Twelve Tribes of Hattie

The Twelve Tribes of Hattie - Ayana Mathis

"Of course Im angry!" She looked at Bell as though she'd have liked to shake her by the shoulders.  "I probably always will be.  But I've been mad all my life, and I finally figured out that I couldn't keep carrying that with me.  Its too heavy and Im too tired.  Time will take care of it, like it does everything else."- Hattie Shepherd

 

 

I was drawn to this book because of the Oprah Book Club, which is always my “go to” for list of good books that I ought to read. I was right away intrigued with the title, the synopsis, to prove the several reviews I have read and of course my excitement to find out how it is related to the twelve tribes of Israel. 

But then obviously, I was wrong because the book is about (SPOILER ALERT and credits below)
a series of interlocking stories about each of the 12 people dependent upon Hattie for love and survival across the 20th century, from Philadelphia and Jubilee in 1925 to Cassie and her daughter Sala in 1980. Their experiences also seem representative, and at times, too, representative. There is Floyd, conflicted about his homosexual desires; Six, who represents the longing to find salvation in religion; Billups, who was molested as a child; Franklin, the alcoholic and gambler who ends up a soldier in Vietnam. Alice marries well but unhappily, and leads a sterile, tranquilised life; Bell is self-destructive; Cassie has schizophrenia. One begins to feel as if there isn't a trauma that this family doesn't face, as Mathis whisks us from one crisis to the next. Just as a character starts to emerge, we are on to the next, a steady stream of shiftless men squandering money in bars and gambling dens while women struggle to hold families together.
(http://www.theguardian.com/books/2013...)

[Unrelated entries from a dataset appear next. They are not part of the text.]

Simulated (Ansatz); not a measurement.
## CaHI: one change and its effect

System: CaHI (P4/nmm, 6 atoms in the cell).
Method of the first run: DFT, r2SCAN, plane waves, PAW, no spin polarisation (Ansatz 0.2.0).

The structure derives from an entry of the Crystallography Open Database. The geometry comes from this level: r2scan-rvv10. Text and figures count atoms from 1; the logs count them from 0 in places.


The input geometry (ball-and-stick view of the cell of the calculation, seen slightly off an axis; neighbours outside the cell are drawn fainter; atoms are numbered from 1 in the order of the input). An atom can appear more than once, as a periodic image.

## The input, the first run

But if the characters drift, the novel does not; it eddies around the rock of Hattie, the woman who grounds her family’s story, and who will not be ground down by it. As unremittingly bleak as her characters’ lives are, Mathis has not produced a grim novel: it is as much about our need for joy as it is about our struggles against bitterness. Written with elegance and remarkable poise, the Twelve Tribes of Hattie is rather like its heroine- a bit withholding at times, but memorable and with the hint of something formidable glinting under the surface.

But why the 3 stars rate? Well, I value very much the spiritual inspiration I could always absorb from every book that I read. I wanna be empowered and at the same time be affirmed of my faith to the One True God, not that I could ever be swayed from my belief. During the journey of the read, I did picked bits and pieces of the optimism that I am wishing for, learning from the triumphs and failures of Hattie and the lives of her children whose existence are the very result of Hattie herself. From the twins to the granddaughter, from the loss to the redemption, the writer really did a good job in relaying her story, despite the hasty way each of the children’s story ended. However, towards the end when her life is indirectly compared with the sufferings of Job (a well know character in the Bible) and the way Mathis somewhat broke that parallelism by changing the course of Hattie (well Sala’s life in particular), that was the turning point of my disappointment. The defiance and pride of Hattie that I sensed at the end of the story, crumbled down the wonder I have felt for her character and the book in general. I really hoped that it didn’t end the way it did, and for Hattie to have found the peace she had long been searching for- because I honestly didn’t think she had, given the way she reacted in the end. Im sure Mathis had her reasons, and probably she didn’t want Hattie's story to be predictable and ordinary- but the thought of imparting the attitude of detachment from God and our faith in Him scares me, not for myself, but for other readers that may be, in some remote way, experiencing similar tragedy as that of Hattie and her children.

Don’t get me wrong, the book was amazing, I just didn’t agree with the ending.